Photo courtesy of the WPJA

Arriving at the venue—a beautiful Victorian mansion. Cringing at the video camera—a video camera! No one said there’d be a video camera! Oh, holy hell. Trying to act natural but realizing it is completely and one hundred percent impossible not to keep looking straight into the lens of the camera like some kind of giant dork and knowing any reality television dreams have been cut abruptly short. Starving. Starving to death. Sitting in a small room, all the dresses lined up on a rack, the hem of the wedding dress trailing against the rug, and realizing a wedding is going to happen, and happen soon, because there is the dress and here is the bride, wringing her hands. Oh thank god, cheese. Oh thank god, champagne.

Disappearing into the bathroom and dressing. Emerging, one by one, in yellow, and suddenly we are a flock of lovely birds, in lovely plumage. Blaming the champagne for the terrible, emotional analogies, but wallowing in the treacle. Holding tight to the arms of the chair as the bride steps into her gown and turns to the mirror. She is nervous, but she shouldn’t be. He loves her so much, and she is so lovely right now. Her mother holds her hand as she steps into her yellow heels.

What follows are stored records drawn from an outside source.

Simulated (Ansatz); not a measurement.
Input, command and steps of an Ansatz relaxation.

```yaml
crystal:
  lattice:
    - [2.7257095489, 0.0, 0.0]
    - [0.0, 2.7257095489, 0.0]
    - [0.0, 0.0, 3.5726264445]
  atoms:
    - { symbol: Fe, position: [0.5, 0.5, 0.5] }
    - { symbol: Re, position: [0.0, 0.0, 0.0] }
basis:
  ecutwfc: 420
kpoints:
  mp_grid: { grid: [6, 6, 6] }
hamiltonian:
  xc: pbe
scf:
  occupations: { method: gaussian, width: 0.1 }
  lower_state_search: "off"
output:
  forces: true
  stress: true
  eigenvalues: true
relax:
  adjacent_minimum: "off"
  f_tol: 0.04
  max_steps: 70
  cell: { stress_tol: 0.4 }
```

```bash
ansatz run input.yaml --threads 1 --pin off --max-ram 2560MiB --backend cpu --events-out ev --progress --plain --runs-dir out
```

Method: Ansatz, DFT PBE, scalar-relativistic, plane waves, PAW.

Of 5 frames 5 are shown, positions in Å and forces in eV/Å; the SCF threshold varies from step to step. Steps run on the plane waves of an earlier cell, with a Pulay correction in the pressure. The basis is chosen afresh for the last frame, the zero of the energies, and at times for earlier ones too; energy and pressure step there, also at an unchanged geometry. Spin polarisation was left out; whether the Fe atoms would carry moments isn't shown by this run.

Isn’t that just divine? I feel like I’ve just been given a behind the scenes look at what being a maid of honor or bridesmaid is really all about, once the invitations have been addressed and the programs have all been folded. It almost makes me want to be asked to be someone’s attendant…almost.

And the winners are…

Monday, April 28th, 2008

It’s official! The first ever Manolo for the Brides Sweepstakes is over. Dunso. Finito.

Don't tell sci-fi contest cat who she ought to be!

The first $50 prize winner, as chosen by a random number generator was Claire, of Confessions of a Chronic Dork. She described her ultimate wedding wish thusly:

I would love to have a live swing band at my wedding. There are only two problems with that fantasy (other than the fact that I’m not yet engaged): 1) Money. 2) Neither the boyfriend nor I know how to swing dance. We’d love to take lessons sometime, but as the relationship is currently long-distance, that might be hard. But I can dream, right?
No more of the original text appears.